Part-time entrepreneur

Michael Heap, UK

I first realised that I wanted to start my own business after watching Richie Rich when I was a kid. Unfortunately, I wasn’t born heir to the Rich Industries empire and so figured out that my best shot of having a McDonald’s in my house was to follow in the footsteps of Messrs. Branson and Sugar and make my own way. However, despite devouring every Dragons Den and The Apprentice episode produced, for some reason I still wasn’t ‘rolling in it’ and so, I ended up going to university, getting a degree and embarking on my Chartered Accountancy exams at EY in the Banking and Capital Markets audit service.

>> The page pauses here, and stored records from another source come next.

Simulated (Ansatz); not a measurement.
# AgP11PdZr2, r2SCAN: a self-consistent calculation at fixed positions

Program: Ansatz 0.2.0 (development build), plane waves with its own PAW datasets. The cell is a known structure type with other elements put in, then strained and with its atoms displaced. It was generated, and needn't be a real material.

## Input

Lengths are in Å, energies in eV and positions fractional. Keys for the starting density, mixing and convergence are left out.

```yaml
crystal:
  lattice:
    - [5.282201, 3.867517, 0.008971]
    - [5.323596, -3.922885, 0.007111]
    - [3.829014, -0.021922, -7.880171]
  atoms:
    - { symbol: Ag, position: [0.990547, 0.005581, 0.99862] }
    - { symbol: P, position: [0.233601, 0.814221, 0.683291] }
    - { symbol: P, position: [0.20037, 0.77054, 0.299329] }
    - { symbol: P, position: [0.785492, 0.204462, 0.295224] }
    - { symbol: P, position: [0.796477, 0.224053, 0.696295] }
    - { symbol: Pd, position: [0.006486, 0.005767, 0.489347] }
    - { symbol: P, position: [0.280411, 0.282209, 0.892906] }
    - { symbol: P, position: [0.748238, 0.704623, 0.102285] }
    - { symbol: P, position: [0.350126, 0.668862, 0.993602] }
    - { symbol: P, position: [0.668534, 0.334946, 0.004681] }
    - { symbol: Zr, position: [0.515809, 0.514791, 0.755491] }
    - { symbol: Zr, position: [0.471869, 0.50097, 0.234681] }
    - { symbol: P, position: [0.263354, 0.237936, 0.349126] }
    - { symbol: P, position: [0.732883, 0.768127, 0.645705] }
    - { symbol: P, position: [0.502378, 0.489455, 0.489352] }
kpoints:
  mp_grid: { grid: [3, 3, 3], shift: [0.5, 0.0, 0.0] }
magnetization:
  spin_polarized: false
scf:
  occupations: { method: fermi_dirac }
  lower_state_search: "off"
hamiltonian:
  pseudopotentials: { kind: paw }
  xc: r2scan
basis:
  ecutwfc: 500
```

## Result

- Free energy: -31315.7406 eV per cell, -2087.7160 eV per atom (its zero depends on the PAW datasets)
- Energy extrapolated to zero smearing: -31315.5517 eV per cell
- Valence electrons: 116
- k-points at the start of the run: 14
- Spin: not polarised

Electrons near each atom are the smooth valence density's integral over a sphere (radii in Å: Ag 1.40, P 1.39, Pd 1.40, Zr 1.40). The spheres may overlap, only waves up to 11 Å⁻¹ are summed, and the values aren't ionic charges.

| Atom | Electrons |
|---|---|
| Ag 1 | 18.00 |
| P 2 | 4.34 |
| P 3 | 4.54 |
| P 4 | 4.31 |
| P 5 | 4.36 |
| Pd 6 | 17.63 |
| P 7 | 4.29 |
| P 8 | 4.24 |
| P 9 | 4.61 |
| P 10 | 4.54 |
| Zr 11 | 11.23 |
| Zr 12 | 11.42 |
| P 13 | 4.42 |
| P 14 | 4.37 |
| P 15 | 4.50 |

Even though I was business-less, the four or so years that followed did provide me with indispensable practical experience in the finance and business industries which gave me ample time to ponder my next move. It was during this time that I formulated my first solid business idea. As luck would have it, I was at a stage in my career (prior to my promotion to manager) and time of the year, when I could consider taking some time out on sabbatical to give it a go. After a few weeks of discussions with my counsellor and engagement partners, it was agreed that I would take three months of unpaid leave.

Now, if this was a movie, then we’d probably say, “And the rest, is history,” but it isn’t. Whilst, I learned an awful lot over those three months about many different things, such as branding, product design and project management, I didn’t have a tremendous amount to show for it.

So, I went back to EY, but with a new tactic; instead of seeing EY as the enormous global organization that it is, I wanted to treat my department and my engagements as their own ‘small’ businesses. Engagements which I could have a say in how they were run. I started thinking more about what I found interesting and what I could get involved in or create myself. How does getting involved in the year-end performance reviews and people engagement strategies sound? It sounds good right? How about providing training sessions on how to provide feedback and avoid common auditing pitfalls? Sure, why not. Or maybe even starting a new FinTech team within Financial Services Assurance?

My initial reaction to learning about FinTech was: so, there are these small start-up companies that are just starting their own banks without branches? And, what’s this blockchain that everyone keeps going on about? Well, that’s pretty different. I started asking around and found out that there were a few others asking similar questions and that we, as an organization, had actually been getting requests in to audit some of these businesses. So, I dived in headfirst and consumed every article, paper and website that I could find on FinTech, reading anything I could get my hands on.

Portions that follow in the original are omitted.